909-546-4700

2014-11-25 Vyos VRRP issues

Introduction

Vyos VRRP allows multiple Vyos routers to act as a single virtual router. Note that these multiple Vyos routers may be running on actual physical hardware, or may themselves be running inside a virtual environment like KVM or Vmware.

Vyos VRRP is built on keepalived, which uses the macvlan kernel module to create the VRRP interfaces. See http://backreference.org/2014/03/20/some-notes-on-macvlanmacvtap/ for an introduction. Although Vyos includes an older VRRP mode, we only consider rfc3768 compatibility mode here.

Which interface?

Consider a pair of Vyos routers, talking to 10.0.0.1 as the external internet gateway, with a small switch connecting them to the outside gateway. From the viewpoint of the ISP 10.0.0.1 device, our (virtual) router has address 10.0.0.2 and some associated mac address generated by VRRP. Our two routers can talk to each other on the 192.168.0.0/24 network using the actual hardware mac addresses of the underlying ethernet interfaces. VRRP will move the 10.0.0.2 ip address and associated mac address between our two Vyos routers.

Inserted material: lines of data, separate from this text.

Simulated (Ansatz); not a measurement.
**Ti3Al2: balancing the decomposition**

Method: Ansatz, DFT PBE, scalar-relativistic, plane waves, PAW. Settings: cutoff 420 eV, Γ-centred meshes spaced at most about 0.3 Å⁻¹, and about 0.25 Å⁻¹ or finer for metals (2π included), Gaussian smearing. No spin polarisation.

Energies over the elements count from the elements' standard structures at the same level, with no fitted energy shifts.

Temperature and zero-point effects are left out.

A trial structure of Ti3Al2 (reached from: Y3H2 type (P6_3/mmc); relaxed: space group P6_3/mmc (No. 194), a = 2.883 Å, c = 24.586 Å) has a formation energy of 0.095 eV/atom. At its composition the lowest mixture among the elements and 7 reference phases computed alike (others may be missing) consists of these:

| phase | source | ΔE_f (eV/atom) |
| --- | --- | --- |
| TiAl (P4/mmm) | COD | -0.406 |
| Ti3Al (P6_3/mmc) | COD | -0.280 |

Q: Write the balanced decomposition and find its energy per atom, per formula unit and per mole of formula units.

set interfaces ethernet eth0 address '192.168.0.253/24'
set interfaces ethernet eth0 vrrp vrrp-group 10 advertise-interval '2'
set interfaces ethernet eth0 vrrp vrrp-group 10 hello-source-address '192.168.0.253'
set interfaces ethernet eth0 vrrp vrrp-group 10 preempt 'true'
set interfaces ethernet eth0 vrrp vrrp-group 10 preempt-delay '20'
set interfaces ethernet eth0 vrrp vrrp-group 10 priority '200'
set interfaces ethernet eth0 vrrp vrrp-group 10 'rfc3768-compatibility'
set interfaces ethernet eth0 vrrp vrrp-group 10 sync-group 'total'
set interfaces ethernet eth0 vrrp vrrp-group 10 virtual-address '10.0.0.2'
set protocols static route 0.0.0.0/0 next-hop '10.0.0.1'

So we end up with two interfaces, eth0 and eth0v10, on each of our pair of routers. We can call eth0 the lower interface, and eth0v10 the upper interface. So which interface is used by packets entering and leaving our router? Ultimately all the traffic goes thru the lower interface, eth0. But from the viewpoint of the ARP, NAT and firewall configuration, we want that traffic to appear on the upper interface.

Patches

Vyos includes modifications to the Linux macvlan kernel module to add MACVLAN_MODE_VRRP, in addition to the four modes (private, vepa, bridge and passthru) supported by the stock macvlan module. Vyos also includes modifications to the keepalivd package to use vrrp mode rather than private mode. Vyos now does a shutdown of the upper device when in backup or fault state, and all the multicast communication between the two Vyos VRRP instances is over the lower devices.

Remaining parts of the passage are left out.